#SAD! Doonesbury in the Time of Trump. By G.B. Trudeau. Andrews
McMeel. $16.99.
Imagine the furor – a furor fueled by and
filled with glee – at this Trump tweet: “I should own all land and buildings in
NY! Decide what gets built where! Who lives where! Who pays how much!
#MakeNYGreatAgain!” How Doonesbury
would go to town over that one! So why didn’t
Garry Trudeau make a big deal about it? Well, because the statements (modified
only slightly, and without the hashtag) actually came not from Donald Trump but
from Bill de Blasio, a hyper-liberal mayor so popular in New York City that he
won re-election in 2017 with 66.5% of the vote. De Blasio even said (on
November 28, 2018) that his strong “socialistic impulse” to have government own
and control all property, determining who lives where and at what price, is
reinforced every day by his constituents.
There is immense comic fodder in that, and
the fact that it never appeared or could appear in the Doonesbury universe is a key both to Trudeau’s popularity and to
his limitations. Like great satirists of yore – Jonathan Swift and Alexander
Pope come to mind, although both wrote far more stylishly than Trudeau does –
Trudeau hammers home the same point of view again and again, shining the
glaring light of his perceived truth on areas he considers to be filled with
darkness and falsehood. Like satirical cartoonists of the past such as Thomas
Nast – who was a better artist, albeit in a somewhat different medium – Trudeau
digs and digs and picks and picks at sociopolitical scabs, although Nast
genuinely wanted change and successfully brought it about, while Trudeau seeks
mainly to complain as loudly as possible about discerned wrongs and wrongdoing
and be the mouthpiece for his many like-minded followers.

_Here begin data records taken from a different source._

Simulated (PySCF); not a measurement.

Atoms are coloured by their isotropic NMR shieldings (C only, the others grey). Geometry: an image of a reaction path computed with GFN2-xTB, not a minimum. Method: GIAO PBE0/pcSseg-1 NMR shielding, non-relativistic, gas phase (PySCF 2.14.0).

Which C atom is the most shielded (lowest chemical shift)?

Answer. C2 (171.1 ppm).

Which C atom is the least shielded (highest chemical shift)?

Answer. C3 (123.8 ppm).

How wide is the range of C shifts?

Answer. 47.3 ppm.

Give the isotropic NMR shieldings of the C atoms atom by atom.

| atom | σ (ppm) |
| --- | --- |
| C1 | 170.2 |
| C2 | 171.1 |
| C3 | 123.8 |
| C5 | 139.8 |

Those followers will very much enjoy #SAD! Doonesbury in the Time of Trump,
and will enjoy being able to understand all of it – which will not be so easy
for any casual reader. Trudeau’s superb caricatures are mixed here, as they
always are, with a Doonesbury
trademark: invented cartoon characters reflecting specific aspects of society,
such as “Jimmy Crow” for the supposedly revived popularity of long-gone “Jim
Crow” laws; even “Mr. Jay,” a talking marijuana joint drawn in
underground-comic style, makes a token appearance in this book. Casual readers
will have trouble figuring this out. Even more confusing are the ways Trump
creates hilarious (to those “in the know”) but puzzling (to those not “in the
know”) representations of individuals. For example, former California Governor
Arnold Schwarzenegger, who is
Austrian-American, is seen in Doonesbury
only as a gigantic, well-muscled arm and hand, and is repeatedly referred to as
“the Gröpenfuhrer.” That is, for those “in the know,” an
amusingly snide reference to his ways with women. It is also deeply offensive,
since it is a pun on “Gruppenführer,” a Nazi paramilitary rank. To understand
just how offensive this is to someone of Austrian heritage, imagine telling a
white person who dislikes spending a lot of money that he or she is a
“cheapskate,” while telling a black person that he or she is “niggardly.” The
words mean the same thing, but choosing to apply a specific one under specific
circumstances would surely cause some people to take offense. But not Doonesbury fans in the case of
Schwarzenegger. Those unfamiliar with the multi-decade evolution of Trudeau’s
strip will not know what to make of the talking arm at all (it is actually a
bit of homage to Al Capp of Li’l Abner fame:
he invented a crimefighter named Jack Jawbreaker, portrayed only as a muscular
arm).
Of course,
the main character in #SAD! Doonesbury in the
Time of Trump is Donald Trump, whom Trudeau hates with all the fervor of his fellow
coastal residents, who refer to the heartland of the U.S. as “flyover country”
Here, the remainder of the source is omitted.